Who should determine whether alien enemy combatants captured in Iraq and Afghanistan are properly in the custody of the U.S. government at the U.S. Naval Station at Guantanamo Bay? The President and Congress have set up special military tribunals to make such determinations, but some federal judges and some critics of President George W. Bush believe that the President’s and the military’s actions in this regard must be subject to review by any of the federal courts. In Article I, Section 9, of the Constitution, a famous provision provides that “The Privilege of the Writ of Habeas Corpus shall not be suspended, unless when in Cases of Rebellion or Invasion the public Safety may require it.”
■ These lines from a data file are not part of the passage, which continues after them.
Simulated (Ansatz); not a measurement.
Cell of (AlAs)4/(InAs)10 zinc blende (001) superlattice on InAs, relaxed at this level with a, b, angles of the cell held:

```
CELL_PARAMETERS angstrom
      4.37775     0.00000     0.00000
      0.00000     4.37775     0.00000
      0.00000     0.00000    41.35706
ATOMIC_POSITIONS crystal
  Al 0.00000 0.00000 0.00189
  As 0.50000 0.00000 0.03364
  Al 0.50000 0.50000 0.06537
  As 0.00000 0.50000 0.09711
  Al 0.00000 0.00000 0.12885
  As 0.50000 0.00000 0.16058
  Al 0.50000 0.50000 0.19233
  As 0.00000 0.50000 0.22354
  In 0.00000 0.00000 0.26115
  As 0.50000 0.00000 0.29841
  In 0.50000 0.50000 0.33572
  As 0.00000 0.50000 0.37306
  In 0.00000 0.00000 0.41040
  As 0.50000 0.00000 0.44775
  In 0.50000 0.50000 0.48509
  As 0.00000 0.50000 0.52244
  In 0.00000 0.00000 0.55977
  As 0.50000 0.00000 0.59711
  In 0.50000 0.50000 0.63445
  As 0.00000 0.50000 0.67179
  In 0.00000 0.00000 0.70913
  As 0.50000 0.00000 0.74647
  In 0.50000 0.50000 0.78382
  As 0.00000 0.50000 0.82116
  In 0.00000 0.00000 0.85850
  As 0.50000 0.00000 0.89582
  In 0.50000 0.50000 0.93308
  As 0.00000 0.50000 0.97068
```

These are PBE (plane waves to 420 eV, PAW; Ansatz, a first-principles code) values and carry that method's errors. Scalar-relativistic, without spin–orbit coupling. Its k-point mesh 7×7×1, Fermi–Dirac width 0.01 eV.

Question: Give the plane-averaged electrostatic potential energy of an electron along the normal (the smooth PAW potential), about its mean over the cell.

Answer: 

The writ of habeas corpus is a centuries-old device from English and American law that guarantees citizens a proceeding to determine if they are being illegally incarcerated by their government. It is not clear, however, whether constitutional protections ought to be extended to alien enemy combatants. It would be reasonable to believe that constitutional guarantees are only for the people of the United States, who purportedly framed and ratified the document, as its first three words suggest.
Nevertheless, in recent decades, the Supreme Court has, more or less, vaguely suggested that habeas corpus and other constitutional rights ought to be considered as basic human rights and that any humans who find themselves in the grips of our government should be able to invoke them. There are some treaties to which the United States is a signatory that make similar suggestions, although, generally, these have not been held to apply to terrorists or other aliens who are not members of the official armed forces of other countries.
In 2004, in the case of Rasul v. Bush, the Supreme Court ruled that alien combatants detained at Guantanamo, which is territory leased from the sovereign state of Cuba, could bring habeas corpus provisions, which would have allowed the federal courts located anywhere in the country generally to second-guess the military authorities with regard to what should be done with the purported terrorists. As might have been expected, many detainees secured the services of American lawyers and sued in habeas corpus actions for their freedom. Then, in the Detainee Treatment Act (DTA) of 2005, Congress passed a statute providing that no habeas corpus actions were available to any “alien detained by the Department of Defense at Guantanamo Bay.” By a conservative reading of the statute and the Constitution, this should have been the end of the matter, but, in Hamdan v. Rumsfeld (2006), the Supreme Court held that the DTA could not be applied to the hundreds of actions that were pending at the time the DTA was passed. The dissenters in Hamdan pointed out that the congressional intent to cover pending cases was clear, but the majority of the Court seemed determined to supervise the Bush administration’s detainee policy. Continuing the dance, in 2006, Congress passed the Military Commissions Act (MCA), which employed an Article III, Section 10 “stripper” to make it absolutely explicit that no habeas corpus actions were to be available for either pending or future cases. Detainees could still, because of another federal statute, challenge the determinations by the military commissions, but this could only be done in the District of Columbia Court of Appeals, which had proved overall to be sympathetic to the Bush administration on these issues.
Lawyers for some of the detainees immediately filed an action claiming that the MCA violated “the Constitution, treaties, statutes, regulations, the common law, and the law of nations.” Space does not permit a treatment of each of these claims, but they were all rejected, in a marvelously sensible opinion issued by two judges of the U.S. Court of Appeals for the District of Columbia Circuit. Turning to previous cases (the common law), the court observed that no case had ever explicitly held that the writ of habeas corpus could be brought on behalf of aliens held in territory that was not part of the country.
“[T]he Constitution,” observed the court, “does not confer rights on aliens without property or presence within the United States.” Rejecting this view, the one dissenting judge in the case held that Congress had no power to strip habeas corpus jurisdiction from the federal courts for these detainees, since there was, at the time of seeking the writ, no “Rebellion or Invasion.” Unfortunately, the majority’s stunningly sensible decision will probably not be the end of the matter, as petitions are currently being filed to get the U.S. Supreme Court to overrule the D.C. Circuit. These days, no one can predict what the Supreme Court will do, but, since the addition of Chief Justice John Roberts and Associate Justice Samuel Alito to the Court, and since the departure of the more liberal Sandra Day O’Connor, it seems more likely that the Court will hold that the habeas writ does not run (as the lawyers say) to Guantanamo. This will hardly be a defeat for the Constitution and the rule of law, since the District of Columbia Circuit will still be able to review the decisions of the military commissions at Guantanamo. It will, however, be a modest victory for the powers of Congress and the executive branch, and a modest reduction in the amount of overweening activism practiced by the federal courts.